I think this is also true of many animal species.

YetAnotherSpartacus · 22/10/2023 10:53

Typing was originally a male pursuit.

So was wearing pink.

I wonder what male crime rates would look like if men were actually deterred and punished.

EBearhug · 22/10/2023 12:14

Computing was originally female, being seen as essentially secretarial- and then mid-late '60s, men realised there was money in it, and despite Grace Hopper being awarded the first "man of the year" award by the American Data Prcessing Managers Assoc, it ended up being seen as a male thing, at least in the Western world; it is not so everywhere.

Mytholmroyd · 22/10/2023 13:19

WarriorN · 22/10/2023 08:15

Thanks for this link @WarriorN - very useful deconstruction of dodgy stats - I work in a different field but this is applicable as so many people use stats to show differences that just aren't real. Cohen's D here I come!

popebishop · 22/10/2023 14:32

soddingspiderseason · 22/10/2023 09:57

I would put into the instinctive category the way that a woman reacts to her young baby. I had an almost psychic link to mine when they were very young. I often woke up a few seconds before they woke up in the night for a breast feed (co-slept with both) and I could differentiate their cry from other babies. There is s 'spidey sense' in those early months. We are mammals and other female mammals also display very deep rooted attachments to their young, that ate instinctive and not learned.

If someone doesn't have that, are they not female? My instincts with my first born were crap...

Godwindar · 22/10/2023 15:00

popebishop · 22/10/2023 14:32

If someone doesn't have that, are they not female? My instincts with my first born were crap...

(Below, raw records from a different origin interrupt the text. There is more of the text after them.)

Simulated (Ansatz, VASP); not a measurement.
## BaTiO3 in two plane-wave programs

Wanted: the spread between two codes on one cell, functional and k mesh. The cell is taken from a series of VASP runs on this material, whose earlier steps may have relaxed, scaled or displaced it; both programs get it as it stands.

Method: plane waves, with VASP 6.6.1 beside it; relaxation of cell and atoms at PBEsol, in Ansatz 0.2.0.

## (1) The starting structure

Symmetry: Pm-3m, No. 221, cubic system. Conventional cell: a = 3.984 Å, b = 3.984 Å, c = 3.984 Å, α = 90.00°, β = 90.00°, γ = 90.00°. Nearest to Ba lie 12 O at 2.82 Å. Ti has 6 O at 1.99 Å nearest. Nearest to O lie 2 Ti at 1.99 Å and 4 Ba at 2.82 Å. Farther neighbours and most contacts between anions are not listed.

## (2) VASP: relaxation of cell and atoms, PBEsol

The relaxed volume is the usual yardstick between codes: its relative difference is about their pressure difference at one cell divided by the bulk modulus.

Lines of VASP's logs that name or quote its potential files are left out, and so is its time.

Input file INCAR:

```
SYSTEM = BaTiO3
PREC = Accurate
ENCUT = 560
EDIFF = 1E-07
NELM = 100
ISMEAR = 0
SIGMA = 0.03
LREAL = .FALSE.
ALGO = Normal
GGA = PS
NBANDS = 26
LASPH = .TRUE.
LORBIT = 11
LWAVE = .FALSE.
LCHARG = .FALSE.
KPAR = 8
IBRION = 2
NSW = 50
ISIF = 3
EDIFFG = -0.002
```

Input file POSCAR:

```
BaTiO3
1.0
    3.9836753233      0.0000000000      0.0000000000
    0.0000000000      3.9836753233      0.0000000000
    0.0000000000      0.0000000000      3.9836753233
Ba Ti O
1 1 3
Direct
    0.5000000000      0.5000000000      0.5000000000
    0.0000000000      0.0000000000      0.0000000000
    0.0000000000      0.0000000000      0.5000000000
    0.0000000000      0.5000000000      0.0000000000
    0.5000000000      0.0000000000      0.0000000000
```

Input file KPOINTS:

I think we have broken an important part of this, which is that like other apes, we are meant to birth but then be in a supported group with the baby. You aren't really meant to go home in your couple with the baby and be an isolated unit, but have the wider group who will pass on knowledge and support you with rearing the infant, particularly where we have very, very underdeveloped infants who will need 2-5 years of intensive rearing. So don't worry. You're also meant to feel a rush of love and with my first I just thought, 'thank fuck that's stopped hurting!' Took me months to love her (massively lucky though that my mum lived 5 mins away and supported me).